GBM initiates planting activities in the GS1 Reserve

Without forests, life on Earth would not be possible. Forests, together with the oceans, are the lungs of the planet and their role in the fight against climate change is vital, absorbing every year some 2,000 million tons of CO2 (the main greenhouse gas and the main culprit of global warming).

The overexploitation of natural resources, through logging or urban growth, is the main cause of desertification attributable to humans, but there are others that do not depend on them. Among them are inconsistent rainfall and seasonal droughts, soil erosion and poor soils, or forest fires due to climate change. Against this backdrop, reforestation is one of the most effective strategies to reverse this problem.

Reforestation consists of replanting deforested areas to recover forests degraded in the recent past.

The GBM forestry team has developed and implemented in the field a clear-cutting trial with five native species in order to evaluate technical criteria for continuous improvement of the restoration plan.

An important area was covered with native species with the collaboration of UNAU students who also assist with the monitoring and follow-up of each planted specimen. 
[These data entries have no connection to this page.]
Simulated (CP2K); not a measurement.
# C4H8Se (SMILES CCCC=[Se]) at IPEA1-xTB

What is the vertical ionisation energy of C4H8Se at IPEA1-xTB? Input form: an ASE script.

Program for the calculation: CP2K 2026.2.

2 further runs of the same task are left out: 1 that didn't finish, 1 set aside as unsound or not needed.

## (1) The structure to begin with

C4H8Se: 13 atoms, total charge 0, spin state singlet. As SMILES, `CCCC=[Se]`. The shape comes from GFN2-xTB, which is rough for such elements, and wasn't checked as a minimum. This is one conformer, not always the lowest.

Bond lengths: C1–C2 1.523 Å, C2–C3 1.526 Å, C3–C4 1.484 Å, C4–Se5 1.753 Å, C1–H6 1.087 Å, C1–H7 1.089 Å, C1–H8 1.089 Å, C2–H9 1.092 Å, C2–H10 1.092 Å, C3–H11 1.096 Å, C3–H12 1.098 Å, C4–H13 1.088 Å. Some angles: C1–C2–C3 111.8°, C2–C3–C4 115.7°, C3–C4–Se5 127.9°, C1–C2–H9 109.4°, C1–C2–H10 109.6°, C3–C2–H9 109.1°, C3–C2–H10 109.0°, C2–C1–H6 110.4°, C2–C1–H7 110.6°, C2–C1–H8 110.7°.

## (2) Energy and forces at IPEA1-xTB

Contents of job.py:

The species were selected based on the criteria of being important for the services they provide to the environment, for their usefulness to humans, and for having promising characteristics for use in restoration and reforestation programs.

GBM has already completed the first internal audit of the survey of forest inventory plots.

Using drone flights, we obtained 3D images of the forest structure in each plot to add credibility to the field measurement system.